- Not to be confused with the Plateau of Sung in Burma.
The Plateau of Tsang is an area in central Tibet, now part of the Ü-Tsang region.[1] The location was incorporated into the Cthulhu Mythos by Frank Belknap Long in his novel The Horror from the Hills.
Description[]
The Plateau of Tsang is a remote region in central Asia that consists mostly of a cold, arid, thoroughly inhospitable desert. Among the men who died trying to cross it are explorers like Steelbrath, Talman, McWilliams, Henley and Holmes. Among the few who did manage to return alive is an American archaeologist named Richardson, who came across a cave in Tsang inhabited by Chaugnar Faugn worshipers, and guarded by faceless yellow creatures who also venerate the primordial elephantine deity. After days of torture, Richardson's endurance impressed the cultists enough that they allowed him to escape and return to America. He was followed by another explorer, Clark Ulman, who likewise managed to brave the plateau and find the cave, where Chaugnar Faugn fed on his blood. (CIRCLE: The Horror from the Hills)

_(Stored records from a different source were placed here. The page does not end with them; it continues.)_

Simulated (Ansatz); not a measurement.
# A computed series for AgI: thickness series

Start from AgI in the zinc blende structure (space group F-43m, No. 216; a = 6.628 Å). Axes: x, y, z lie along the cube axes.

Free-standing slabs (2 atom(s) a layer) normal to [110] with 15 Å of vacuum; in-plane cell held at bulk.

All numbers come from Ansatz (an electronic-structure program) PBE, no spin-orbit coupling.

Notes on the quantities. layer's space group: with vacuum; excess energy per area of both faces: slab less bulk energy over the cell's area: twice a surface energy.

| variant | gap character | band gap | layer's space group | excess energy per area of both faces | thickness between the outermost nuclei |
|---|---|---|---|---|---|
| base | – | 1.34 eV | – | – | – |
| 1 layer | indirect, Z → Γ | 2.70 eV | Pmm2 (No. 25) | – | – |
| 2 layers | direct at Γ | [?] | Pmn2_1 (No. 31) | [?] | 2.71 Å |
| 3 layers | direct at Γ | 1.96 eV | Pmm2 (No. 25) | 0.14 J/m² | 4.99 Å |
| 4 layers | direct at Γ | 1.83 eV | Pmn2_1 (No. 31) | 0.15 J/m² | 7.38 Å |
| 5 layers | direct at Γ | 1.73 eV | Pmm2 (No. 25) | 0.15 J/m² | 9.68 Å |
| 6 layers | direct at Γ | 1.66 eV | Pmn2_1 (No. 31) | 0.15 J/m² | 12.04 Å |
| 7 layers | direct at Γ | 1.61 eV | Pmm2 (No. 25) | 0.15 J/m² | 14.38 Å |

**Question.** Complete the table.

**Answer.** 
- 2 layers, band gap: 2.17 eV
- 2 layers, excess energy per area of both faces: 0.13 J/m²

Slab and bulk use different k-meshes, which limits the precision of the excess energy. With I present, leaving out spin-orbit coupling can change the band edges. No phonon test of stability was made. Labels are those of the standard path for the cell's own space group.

Professor Harold Hadley Copeland, in his 1913 expedition to central Asia, crossed the Plateau of Tsang to get to the northern mountains, where he discovered the tomb of the Muvian wizard Zanthu (EXP: "The Dweller in the Tomb", "Out of the Ages", "The Horror in the Gallery") who escaped the destruction of Mu. On September 24, 1913, Copeland wrote in his journal that "only poor Richardson and the unfortunate Clark Ulman have gone as far as I into this forbidden Tsang Plateau region". Copeland also noted the Plateau's dryness, utter sterility and incredibly ancient fossil strata with no sea life, suggesting that the region might have remained on dry land since Pre-Cambrian times. (EXP: "The Dweller in the Tomb")
Water obtained from the Plateau's snows has a bad taste as if it was somehow contaminated (EXP: "The Dweller in the Tomb"), forcing those who cross the desert to drink their own blood or that of their mount animals to survive (CIRCLE: The Horror from the Hills, EXP: "The Dweller in the Tomb"). Copeland also reports having many encounters with the Mi-Go in this area (EXP: "The Dweller in the Tomb"), but it's not known whether they correspond to the "faceless guardians" encountered by Richardson and Clark Ulman.
It is possible that the Plateau of Tsang might be dimensionally connected to the Plateau of Leng (EXP: "The Dweller in the Tomb"), which the Necronomicon claims to be located in central Asia as well (HPL: "The Hound", At the Mountains of Madness), but which might exist simultaneously in Antarctica (HPL: At the Mountains of Madness) and the Dreamlands (HPL: The Dream-Quest of Unknown Kadath).
Behind the Mythos[]
The Tibetan region of Ü-Tsang is referenced in "The Last Test", by H. P. Lovecraft and Adolphe de Castro.